Makes perfect sense.

> > Among other things, I'd rather have an interface like the syscall
> > interface, where calling a non-existent syscall *works* and produces
> > ENOSYS.
> 
> >  Then, code that always says "die if the syscall fails" will
> > die, and code that uses the syscall for optional functionality will
> > gracefully fall back.  More importantly, I then don't need a conditional
> > at every callsite.
> 
> Well you should be checking the return value and acting appropriately.  In
> your case, you still need to do:
> 
> if (syscall(...) == ENOSYS) {
>     do_fallback();
> }

Except that I can fold that in with all the other errno handling, which
will tend to make it a bit more natural.  I frequently won't need to
distinguish between ENOSYS and any other error.  (Also, presumably you
meant if (syscall(...) < 0 && errno == ENOSYS) { ... }.)

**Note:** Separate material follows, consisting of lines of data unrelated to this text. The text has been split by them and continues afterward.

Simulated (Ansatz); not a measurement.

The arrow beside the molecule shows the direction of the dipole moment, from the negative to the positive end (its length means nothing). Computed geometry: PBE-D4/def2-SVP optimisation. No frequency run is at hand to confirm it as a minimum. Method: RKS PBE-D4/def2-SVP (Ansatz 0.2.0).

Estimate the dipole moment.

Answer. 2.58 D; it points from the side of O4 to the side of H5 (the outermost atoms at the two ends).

> >>>>> In particular, the minor version serves as a hint to the programmer that
> >>>>> if they link against libABC.so.1.1, they might or might not successfully
> >>>>> run against libABC.so.1.0, depending on what symbols they used.
> >>>> 
> >>>> IMO, that should be annotated in header files in a way that allows those
> >>>> symbols to be weak linked and checked for at runtime (and thus go down an
> >>>> alternative codepath if unavailable).
> >>> 
> >>> Not unless that gets wrapped in some kind of interface that avoids the
> >>> need to check all used symbols against NULL before using them; I'd
> >>> prefer to make that the dynamic linker's job.
> >> 
> >> Yes, the dynamic linker will bail on you if you try to actually *use* the
> >> symbol, but you still need to check it.  I'm not sure what kind of interface
> >> you want.  This seems rather straightforward to me:
> >> 
> >> #if I_WANT_TO_SUPPORT_OLD_LIBRARY_VERSIONS_WITHOUT_STRLCPY
> >> if (strlcpy) {
> >>   strlcpy(...);
> >> } else
> >> #endif
> >> {
> >>   strncpy(...);
> >>   ...;
> >> }
> > 
> > No, I'd rather the interface looked like this:
> > 
> > strlcpy(...);
> > 
> > Or, if I don't want to count on that, and I don't want to provide a
> > compatible strlcpy replacement via autoconf or similar:
> > 
> > strncpy(...);
> > extra_pile_of_ugly(...);
> > 
> > That applies to the case where I need something with strlcpy's
> > functionality unconditionally, and only the implementation varies.  In
> > the case of something like XInput 2 support, a library that wants to use
> > XInput 2 iff available could use dlsym to use it conditionally (in which
> > case they work even with the library unavailable).
> 
> dlsym is a horrible interface for clients of a library.  They should be
> able to just use the real symbols, and the dlsym-cruft should be "done" by
> the dynamic linker.

Given the idiom you outlined above, I agree entirely.

> > Such a library could
> > also use weak symbols, though that seems both more error-prone and more
> > difficult to specify in a header file (you'd need either separate
> > headers for weak and non-weak usage or some kind of #define WEAK_XI2
> > before including the header file).
> 
> You don't need two header files, you just need something like the OS X
> availability macros which handle it based on the version the symbol
> entered in, and the version that we want to support running on.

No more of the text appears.